If you've read tutorial 1, 2 or 3 then you absolutely need to read this one.

What I've been doing is generating mysqldump load files on a normal MySQL instance and then feeding them into an Amazon RDS hosted Aurora db. Normally I'm beyond conservative with the storage layer of anything I build but this time I went for the gusto and used something new - Amazon Aurora.

What I've just discovered is terribly, terribly troubling. I'm encountering silent load failures where data I've exported is in the dump files but NOT in Aurora after the load. I discovered this one time thru an error message and other than that I haven't seen an error message but I am missing data.

Now given the convoluted gyrations with split, sync and cat to recombine, it would be easy to assume that the issue is mine but I only used split / cat on two tables of data and there are issues with at least 3 tables so one of the tables did NOT use split / cat. Here's an example:

source:
select count(*) from large_table;
+----------+
| count(*) |
+----------+
| 72994268 |
+----------+
1 row in set (1 min 28.98 sec)

aurora:
select count(*) from large_table;
+----------+
| count(*) |
+----------+
| 43012074 |
+----------+
1 row in set (30.66 sec)

And this was one of the non split files. The files done with split are worse.

I have an ec2 instance configured as a high performance db server so I'm loading one of the offending files into to see if I can eliminate Aurora as the issue.

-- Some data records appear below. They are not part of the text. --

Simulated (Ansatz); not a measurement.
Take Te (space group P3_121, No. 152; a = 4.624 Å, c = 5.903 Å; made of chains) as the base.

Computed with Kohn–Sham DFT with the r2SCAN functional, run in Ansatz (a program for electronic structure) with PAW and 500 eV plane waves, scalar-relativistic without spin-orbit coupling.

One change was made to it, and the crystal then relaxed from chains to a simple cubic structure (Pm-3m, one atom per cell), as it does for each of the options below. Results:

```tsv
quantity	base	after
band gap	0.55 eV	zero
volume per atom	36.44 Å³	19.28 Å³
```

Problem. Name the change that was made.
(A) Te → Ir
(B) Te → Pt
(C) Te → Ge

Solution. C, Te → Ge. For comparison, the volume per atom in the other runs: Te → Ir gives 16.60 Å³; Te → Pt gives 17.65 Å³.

And I'm not going to definitely say that the issue is Aurora. I've prematurely pointed the finger in the past and that's not fair. What I do think is fair is to say the following:

  • Do not assume that because an import succeeded that all your data is there
  • Absolutely verify row counts from source to destination
  • I don't know that row counts indicate success; I think you need a checksum of sql statements from source to destination but that's a much harder problem

More later if / when I understand this.